When colors are presented, it should be done by fully uniformed members of the military, either active duty, reserve or retired. The U.S. flag bearer is in the center of the line, surrounded by the state and unit flag bearers, if present. Capping each end of the line are guards, who often carry rifles and must know the proper way to salute while carrying one.
A caller, typically the highest-ranking member of the color guard, is the first to take action in a military color guard. He or she walks purposefully to where the flags will be posted and stands at attention, with the body erect, hands stiffly at the sides, and heels touching. He or she then tells the color guard to prepare to present the colors and then orders them to attention after a short pause.
Using a different tone, with less authority and more like a request, the caller asks those in attendance to stand after ordering the color guard into place. Returning attention to the guard, the caller moves the bearers and guards in an orderly column to where the colors will be posted. The column starts walking with the right foot. A range of commands will be used to perform this task, such as "left face," "right face," "forward march" and "ready, halt."
Once the military color guard is halted at attention, facing the caller, its members are ordered to post the flags. While the guards and caller salute, the flag bearers move forward to the flag pole base where the flags will stand. They insert all the flags at the same time, as uniformly as possibly.
Just after posting the flags, the caller commands, "Color guard, address the colors," at which point the flag bearers retreat two steps, perform an about-face to face the U.S. flag, and salute. During most ceremonies, it is at this point after the posting of colors by a military color guard, that those in attendance recite the Pledge of Allegiance, led by the caller. With the command, "Regroup," the military color guard reassembles in line to be led away.

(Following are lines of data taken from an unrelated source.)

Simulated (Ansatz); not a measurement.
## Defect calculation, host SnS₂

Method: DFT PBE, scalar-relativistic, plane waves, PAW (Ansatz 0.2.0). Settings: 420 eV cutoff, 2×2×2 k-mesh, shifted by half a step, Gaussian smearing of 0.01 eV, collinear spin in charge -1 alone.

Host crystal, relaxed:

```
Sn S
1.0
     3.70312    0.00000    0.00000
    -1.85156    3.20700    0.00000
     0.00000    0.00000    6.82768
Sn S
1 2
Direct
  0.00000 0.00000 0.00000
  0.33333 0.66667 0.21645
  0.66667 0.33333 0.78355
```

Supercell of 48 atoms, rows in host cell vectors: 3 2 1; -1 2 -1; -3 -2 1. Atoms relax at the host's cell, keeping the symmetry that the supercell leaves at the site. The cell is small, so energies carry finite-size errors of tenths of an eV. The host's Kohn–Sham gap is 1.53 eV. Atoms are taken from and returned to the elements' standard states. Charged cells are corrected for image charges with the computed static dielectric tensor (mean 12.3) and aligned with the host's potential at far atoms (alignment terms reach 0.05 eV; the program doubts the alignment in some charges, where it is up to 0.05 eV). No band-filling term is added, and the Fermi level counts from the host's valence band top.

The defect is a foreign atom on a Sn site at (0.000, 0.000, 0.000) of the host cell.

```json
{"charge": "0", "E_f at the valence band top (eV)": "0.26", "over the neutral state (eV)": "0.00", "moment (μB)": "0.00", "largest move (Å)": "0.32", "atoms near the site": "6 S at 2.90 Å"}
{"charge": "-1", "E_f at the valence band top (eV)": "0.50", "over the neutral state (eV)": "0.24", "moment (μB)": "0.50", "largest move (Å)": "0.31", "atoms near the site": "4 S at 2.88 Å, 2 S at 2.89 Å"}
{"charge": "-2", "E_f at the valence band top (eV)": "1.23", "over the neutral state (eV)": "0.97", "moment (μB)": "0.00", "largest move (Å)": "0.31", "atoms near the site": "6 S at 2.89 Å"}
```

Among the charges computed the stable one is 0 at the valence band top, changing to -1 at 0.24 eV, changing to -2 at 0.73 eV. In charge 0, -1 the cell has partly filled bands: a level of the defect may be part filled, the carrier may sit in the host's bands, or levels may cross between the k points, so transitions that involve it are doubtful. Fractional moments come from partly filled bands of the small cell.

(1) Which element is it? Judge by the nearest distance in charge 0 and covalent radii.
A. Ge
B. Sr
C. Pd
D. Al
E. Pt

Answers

Watching a well-trained color guard is fascinating. I was in JROTC in high school and our color guard worked hard to train to present the colors in the right way. You have to listen to the squad leader and be able to march at the correct tempo, as well as learn to post the flags in unison. It's not nearly as easy as it looks.
A good color guard also respects what they are doing. They understand the solemnity of their task. In the military, often only those persons with the best conduct and service records are chosen for the color guard. It is an honor in and of itself.